There are plans to funnel the revenue generated by sustainable lion hunting directly to the places where the threat against the lions is greatest: areas where there are few wild animals for the lions to prey upon and where they have been attacking livestock, exposing themselves to angry farmers who have no qualms about killing them.
Nowell suggests that an economical way of improving the cohabitation of lions and farmers could, for example, be to use some of the money to improve livestock enclosures. Lions that prowl around the thorn bush enclosures at night send the livestock into such a panic that they break the crudely built gates, inadvertently becoming easy prey for the lions. Enclosures with protective banks of stone, solid fencing and guard dogs could make the livestock less susceptible to attacks by lions, says Nowell.
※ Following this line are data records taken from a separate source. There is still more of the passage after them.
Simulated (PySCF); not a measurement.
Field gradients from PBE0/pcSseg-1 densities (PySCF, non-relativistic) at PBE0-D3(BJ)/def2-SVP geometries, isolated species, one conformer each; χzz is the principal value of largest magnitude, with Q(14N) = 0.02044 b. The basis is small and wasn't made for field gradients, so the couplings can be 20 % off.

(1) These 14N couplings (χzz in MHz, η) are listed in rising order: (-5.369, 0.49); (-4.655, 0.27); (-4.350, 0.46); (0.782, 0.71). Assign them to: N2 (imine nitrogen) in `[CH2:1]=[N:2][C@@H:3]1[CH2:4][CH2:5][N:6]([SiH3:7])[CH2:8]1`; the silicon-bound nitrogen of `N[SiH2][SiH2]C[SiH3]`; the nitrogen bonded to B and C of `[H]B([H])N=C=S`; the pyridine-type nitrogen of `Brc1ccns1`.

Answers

But Daniela Freyer of Pro Wildlife, a conservation organization, is skeptical of the strategy. "In theory better regulation is a good approach," she argues, "but in practice, who is going to control the implementation?" The resources available to nature conservation officials in many countries are sparse to begin with and they have enough problems just trying do deal with their current workload. New responsibilities for hunting programs would merely exacerbate them. "Besides, the solution is entirely optional and in no way obligatory," she says.
Criticism or not, conservationists will soon be accompanying hunters in Tanzania, Mozambique and Botswana as the wealthy thrill-seekers stalk their mane-wearing prey.
In the end, however, the lions may find a way to secure their own survival. Along the Linyanti River in Botswana, for example, they appear to have developed their own strategy for avoiding strife with the farmers: they have taken to hunting hippos.